Live stream? More like dead stream.
When the NFL Sunday Ticket rights were up for grabs this offseason, everyone was hoping the league would step into the future and make the game more accessible.
Specifically, the NFL had a great chance to partner with a streaming service to make it easier to watch games on Sundays. For all of its issues, MLB might be leading the charge in accessibility to games with MLB.tv allowing fans to watch out-of-market games with relative ease. NBA League Pass has its problems but the concept of it is something that the NFL absolutely could have stolen.
Instead, the new NFL Sunday Ticket experience has been a total nightmare all season long. YouTube TV was the service that the league partnered with, something that annoyed fans at the time since it might have been the single worst option on the table.
The result has been as bad as everyone expected. Prices were laughed at when the deal was announced, but anyone who is paying over $300 for the ability to watch games on Sunday are being met with constant issues that make enjoying games impossible.
NFL Sunday Ticket issues were driving fans crazy in Week 8
Tampa Bay Buccaneers fans were squarely in the center of this problem on Sunday. The Bucs played on Thursday, which meant fans were in a position to kick back and casually enjoy some football.
NFL Sunday Ticket and YouTube TV had other ideas, though. Fans started complaining about streams buffering and freezing, and it turned out to be a widespread issue.
It's also not a new issue, which makes the whole transition to YouTube TV even more frustrating.

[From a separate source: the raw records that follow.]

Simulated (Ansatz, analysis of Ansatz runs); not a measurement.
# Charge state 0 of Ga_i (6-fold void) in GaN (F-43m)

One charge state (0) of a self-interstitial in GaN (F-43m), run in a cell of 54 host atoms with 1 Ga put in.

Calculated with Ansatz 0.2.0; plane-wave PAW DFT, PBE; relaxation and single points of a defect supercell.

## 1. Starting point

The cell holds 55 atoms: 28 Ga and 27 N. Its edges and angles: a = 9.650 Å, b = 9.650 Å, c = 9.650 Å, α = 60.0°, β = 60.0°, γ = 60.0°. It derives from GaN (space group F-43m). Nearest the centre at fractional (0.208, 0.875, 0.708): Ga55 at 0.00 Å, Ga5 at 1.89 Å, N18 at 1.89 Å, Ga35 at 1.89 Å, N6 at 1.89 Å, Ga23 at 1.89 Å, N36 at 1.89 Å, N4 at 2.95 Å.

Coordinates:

When the NFL Sunday Ticket rights were going to be up for grabs, the best landing spots seemed to be services like Hulu or Apple -- services people actually enjoy using. Taking a page from NBA League Pass, the NFL could have charged individually for games on Apple and allow fans to purchase out-of-market games as easily and familiarly as buying a movie.
YouTube TV is still a largely unknown service compared to its competitors, and this is exactly the opposite way to make a name for the service. It seems whenever the service gets mentioned it's negative, and drawing the ire of NFL fans is a good way to end up on the wrong side of the streaming wars.